Tuesday, November 6, 2018

Rubrics and Resources for a Diverse Faculty and Graduate Student Body

The editors of the AASWomen Newsletter are receiving many ads for tenure-track faculty positions and fellowship opportunities. Thank you for sending them! 

As we enter the "hiring season", please think about using rubrics in decisions related to hiring and, in the case of graduate school, admission*. Please also consider making them transparent by publishing them so that applicants are aware of the evaluation criteria. All of us are born with biases and they play out in our lives every day, especially when considering who to add to our department, field, and/or community. Rubrics allow us to compartmentalize those factors that are most important to us and allow a standardization of the factors to be considered, among all members of the decision committee.

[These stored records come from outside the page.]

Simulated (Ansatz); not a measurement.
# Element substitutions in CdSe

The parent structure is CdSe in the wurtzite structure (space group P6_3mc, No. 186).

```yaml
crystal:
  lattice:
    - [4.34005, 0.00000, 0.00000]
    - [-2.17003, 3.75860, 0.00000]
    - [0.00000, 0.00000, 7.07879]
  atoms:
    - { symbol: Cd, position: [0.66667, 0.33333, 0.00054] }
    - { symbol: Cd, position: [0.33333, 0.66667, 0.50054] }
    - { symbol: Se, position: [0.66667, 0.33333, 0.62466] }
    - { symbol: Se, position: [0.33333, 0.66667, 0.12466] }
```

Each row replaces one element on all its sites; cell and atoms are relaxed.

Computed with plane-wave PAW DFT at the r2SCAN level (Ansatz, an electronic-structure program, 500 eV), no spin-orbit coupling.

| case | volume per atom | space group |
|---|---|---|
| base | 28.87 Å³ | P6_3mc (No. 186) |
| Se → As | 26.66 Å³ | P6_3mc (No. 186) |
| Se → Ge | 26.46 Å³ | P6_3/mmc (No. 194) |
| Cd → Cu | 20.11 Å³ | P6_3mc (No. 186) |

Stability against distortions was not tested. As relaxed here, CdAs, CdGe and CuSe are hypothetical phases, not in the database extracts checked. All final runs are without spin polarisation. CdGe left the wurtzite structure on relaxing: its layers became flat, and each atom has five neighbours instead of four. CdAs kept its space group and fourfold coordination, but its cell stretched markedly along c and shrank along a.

I've listed some resources here that may be useful to you and/or your department. Feel free to share widely!

Faculty Search Toolkit (Michigan State University)

Faculty Hiring Evaluation Rubrics (University of Michigan, via the University of Washington)
Checklist for Hiring (Michigan Tech)

Multiple resources, incl. a variety of rubrics and a list of best practices (University of North Carolina at Charlotte)

More resources (University of Michigan)

While the above resources are focused on practices to hire a diverse faculty, the guidelines can certainly be applied to accepting graduate students and the rubrics can be revised accordingly. As far as I can tell, no one has developed any rubrics for graduate school admission, but the need is real! So, if you design one, it will be a great resource and the CSWA can help you disseminate it widely! 

A quick Google search on "rubric evaluating grad student applications" provided some promising links:

Holistic Review in Graduate Admissions (Council of Graduate Schools)

Finally, rubrics to evaluate PhD Qualifying Exams also exist. You can find one here (pdf) and here (doc).

Do you know of other resources? Let us know! and check out the CSWA's page for additional information.

* I thank my salon group at the Maria Mitchell Women in Science Symposium for the stimulating discussions that lead to this post.